What is it?
The new Volkswagen Polo is the sixth generation of the big-selling supermini.
More space, more efficiency, more technology
The new Volkswagen Polo is a thorough evolution of an already impressive package. The sixth-generation car does everything its predecessor did, but better.
Buyers of the new Polo will find more space, no less quality, enough technology and an exemplary safety package. And out on the road, the car performs in an effortless manner that makes it very easy to live with.
The Polo might not have quite the handling prowess of its direct rival, the best-selling Ford Fiesta. But the VW matches its rivals in many areas and exceeds them in many others.
The Volkswagen Polo is a prime example of what the German brand does so well. Now entering its sixth generation, the supermini has steadily increased its sales on a basic recipe of reliability and safety.
While emissions scandals and their fallout over the past couple of years have turned VW into the badge that some love to hate, the fact remains that its cars still sell in great numbers – last year sales were up 0.7%, which doesn’t sound a lot until one considers the market as a whole slipped almost 6%. And almost unnoticed, VW’s 208,000-plus registrations moved the brand ahead of Vauxhall to become the UK’s second biggest car badge after Ford.

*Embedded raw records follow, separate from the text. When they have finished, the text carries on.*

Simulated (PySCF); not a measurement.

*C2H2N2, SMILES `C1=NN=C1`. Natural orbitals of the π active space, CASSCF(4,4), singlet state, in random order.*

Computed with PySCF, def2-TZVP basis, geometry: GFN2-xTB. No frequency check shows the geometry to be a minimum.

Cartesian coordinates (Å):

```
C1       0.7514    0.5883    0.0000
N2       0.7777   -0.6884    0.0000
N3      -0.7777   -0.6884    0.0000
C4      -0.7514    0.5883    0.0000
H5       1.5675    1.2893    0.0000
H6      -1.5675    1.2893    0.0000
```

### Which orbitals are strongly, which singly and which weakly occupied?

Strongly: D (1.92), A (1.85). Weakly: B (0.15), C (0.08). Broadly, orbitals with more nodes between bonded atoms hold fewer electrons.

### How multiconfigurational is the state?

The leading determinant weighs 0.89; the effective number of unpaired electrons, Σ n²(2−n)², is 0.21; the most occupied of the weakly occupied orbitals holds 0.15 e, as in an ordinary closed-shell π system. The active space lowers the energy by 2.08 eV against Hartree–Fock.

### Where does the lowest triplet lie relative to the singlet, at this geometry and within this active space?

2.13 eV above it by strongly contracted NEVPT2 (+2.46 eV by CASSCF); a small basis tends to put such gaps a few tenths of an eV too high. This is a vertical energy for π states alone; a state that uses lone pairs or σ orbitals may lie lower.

The Polo is a massive part of that. With close to 48,000 finding homes with UK buyers in 2017, it’s Volkswagen’s second-biggest seller, though some way behind the Golf. And the Polo holds seventh in the UK’s ten best-selling cars.
In terms of superminis, only the Ford Fiesta – Britain’s most popular car of all – and the Vauxhall Corsa beat the Volkswagen. When it first launched way back in 1975, the little Polo sat in the shadow of cars such as the Renault Clio and Peugeot 205, but it has steadily overtaken them, basically because it is so damned dependable…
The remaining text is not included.